If you never contacted any of your friends

67 replies

Sosadandempty · 09/04/2020 18:09

how many of them do you think would eventually contact you?

In my case I can think of two people who would eventually contact me maybe - after weeks and weeks. It tends to be me who contacts people first normally.

It has made me realise that aside from my responsibility to my teens who need to live near their school, I could up sticks without anyone batting an eyelid or noticing. It also feels lonely.

That’s all really. Not wallowing, just comparing notes.

OP posts:
Toomboom · 10/04/2020 10:52

None. I was always the one to contact/ visit. But realised that it never happened the other way round. It was expected that I would be the one to contact/ visit. So I stopped doing it. Been at least 5 years now, and they haven't made contact as to whether I am even alive. So much for friendship.

OneKeyAtATime · 10/04/2020 10:59

6 I think. We barely see each other 'for real' as we are scattered all over the world but do keep in touch online. We are not part of the same friendship group. These are separate, one to one friendships. I don't know if that makes a difference in terms of dynamics.

wheresmymojo · 10/04/2020 11:03

I feel sorry for the people who are saying that there must be something dislikeable about them - I am totally sure that is not the case

Actually, I'm totally sure...like, 100% sure that it is the case that there is something dislikeable about you

Because there's something dislikeable about every single person. Every single one. No exceptions.

I have a wide group of friends and I can tell you that I'm lazy, occasionally irritable, a bit of a know it all, greedy (with food), often scruffy, and a bit too blunt. All of my friends would agree with this list and probably chuck a few more things in too.
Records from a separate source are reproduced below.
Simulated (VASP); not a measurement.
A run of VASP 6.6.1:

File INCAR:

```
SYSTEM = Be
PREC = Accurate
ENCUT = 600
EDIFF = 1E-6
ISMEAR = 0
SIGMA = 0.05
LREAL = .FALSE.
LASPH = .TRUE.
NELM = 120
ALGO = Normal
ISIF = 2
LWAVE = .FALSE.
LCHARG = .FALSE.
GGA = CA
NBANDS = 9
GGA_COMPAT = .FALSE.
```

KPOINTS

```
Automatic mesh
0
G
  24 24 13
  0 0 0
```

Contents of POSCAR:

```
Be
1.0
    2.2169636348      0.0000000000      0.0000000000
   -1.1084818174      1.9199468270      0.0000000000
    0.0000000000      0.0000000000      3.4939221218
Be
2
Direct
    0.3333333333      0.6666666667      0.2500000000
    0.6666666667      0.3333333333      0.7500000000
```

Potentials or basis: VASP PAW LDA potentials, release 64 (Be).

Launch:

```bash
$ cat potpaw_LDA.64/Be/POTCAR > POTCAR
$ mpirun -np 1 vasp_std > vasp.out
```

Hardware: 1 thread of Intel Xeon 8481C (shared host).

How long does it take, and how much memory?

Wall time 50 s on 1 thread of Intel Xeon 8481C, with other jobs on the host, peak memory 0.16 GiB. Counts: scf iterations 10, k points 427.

The key is knowing that you are worthy and that is irrespective of whatever your list of dislikeable things is.

Because it's impossible to be fully likeable.

A. Because we're human which means we are never perfect, and

B. Even if you were 'perfect' someone would find that dislikeable

I mean, take, for example - Holly Willoughby. I think she's lovely and seems close to personality perfect to me.

But start a thread about her on here and you'll find a dozen things that other people find dislikeable about her.

It's just about finding your people.

There's no point worrying about being dislikeable because every single human is dislikeable to some people.

wheresmymojo · 10/04/2020 11:05

See what I mean about being a know it all; I'm full of fucking wisdom today

onemouseplace · 10/04/2020 11:06

Out of my group of friends, 2 definitely would, 2 wouldn't. Out of the two that would, one is super sociable and friendly and would be organising something. The other one would see it as her duty.

WTF0ver · 10/04/2020 11:22

Yea I have a friend that I've been friends with since childhood and it's been going off the boil since she had kids. I've messaged a few times since lockdown but I've realised now that it's always me who gets in touch so I'm going to leave it and see if she contacts me for a change.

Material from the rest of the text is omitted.